Monday, March 2, 2026

Peter Thiel’s Founders Fund Fully Exits ETHZilla

Photorealistic treasury dashboard showing Ether exposure shrinking amid tokenized real-world assets.

Peter Thiel’s Founders Fund Fully Exits ETHZilla

Founders Fund, the venture firm associated with Peter Thiel, exited its entire 7.5% stake in ETHZilla, a move shown in SEC filings and disclosed on February 18, 2026, after the company’s shares collapsed roughly 97% from $107 to about $3. The filing-confirmed exit removed a high-profile institutional endorsement at a moment when ETHZilla’s treasury strategy is under intense pressure.

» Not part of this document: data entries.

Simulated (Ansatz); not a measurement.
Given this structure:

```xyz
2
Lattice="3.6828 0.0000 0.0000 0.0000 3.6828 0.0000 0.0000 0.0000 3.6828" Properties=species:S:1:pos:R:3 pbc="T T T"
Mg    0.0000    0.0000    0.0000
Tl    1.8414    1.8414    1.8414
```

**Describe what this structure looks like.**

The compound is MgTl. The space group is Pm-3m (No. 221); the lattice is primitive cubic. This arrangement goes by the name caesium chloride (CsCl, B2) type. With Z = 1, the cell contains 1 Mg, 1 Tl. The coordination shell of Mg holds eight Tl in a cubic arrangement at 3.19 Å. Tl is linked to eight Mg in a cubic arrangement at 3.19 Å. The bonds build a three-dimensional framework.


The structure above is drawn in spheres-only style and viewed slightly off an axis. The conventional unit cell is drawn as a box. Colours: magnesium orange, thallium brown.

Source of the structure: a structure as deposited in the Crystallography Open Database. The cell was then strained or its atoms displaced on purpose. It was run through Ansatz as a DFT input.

The divestment followed a period of large Ethereum sales by ETHZilla in late 2025, and it has sharpened questions about balance-sheet models that concentrate exposure in a single crypto asset. The sequence ties equity downside directly to treasury liquidity decisions, turning crypto volatility into a corporate governance and capital-structure event.

Liquidity Stress Inside the Treasury Playbook

ETHZilla’s disclosures and market reporting described explicit liquidity moves: the company sold about $40 million of Ether in October 2025 to fund share buybacks, then sold another $74.5 million in December 2025 to service senior secured convertible debt. Those transactions show how quickly a crypto-heavy treasury can shift from accumulation to forced monetization when buyback policy and creditor obligations collide.

SEC filings indicate Founders Fund completed the divestment by the end of 2025, exiting a position that had previously lent institutional validation to ETHZilla’s Ethereum-focused treasury approach. Market commentary framed the sale as de-risking after sustained declines, including a reported 28.4% drop in Ethereum during Q4 2025 and continued weakness into early 2026.

A Strategic Pivot Toward Tokenized RWAs

Facing mounting capital pressure, ETHZilla announced a strategic pivot away from pure Ether accumulation and toward tokenizing real-world assets to pursue steadier revenue streams. The company’s stated examples, including equity linked to leased jet engines and securitized manufactured home loans, signal an attempt to diversify away from single-token dependence.

For corporate treasuries and institutional risk owners, the episode highlights how concentration can create liquidity shocks and how debt covenants can turn price drawdowns into forced sales that undermine realized value. When a volatile token is the primary liquidity buffer, market, credit, and governance layers can compound stress rather than absorb it.

From an infrastructure and risk-management lens, ETHZilla’s late-2025 liquidations illustrate the friction between on-chain asset holdings and off-chain debt obligations, where timing and execution constraints can damage confidence. The practical lesson is that treasury design must reconcile custody and liquidity assumptions with capital-structure reality, especially under severe drawdown scenarios.

As ETHZilla shifts toward RWA tokenization, the market will watch whether those instruments deliver the steadier cash flows and covenant headroom the company is seeking. The case also reinforces a feedback loop that treasurers can’t ignore: large institutional exits can both reflect and accelerate deleveraging once confidence breaks.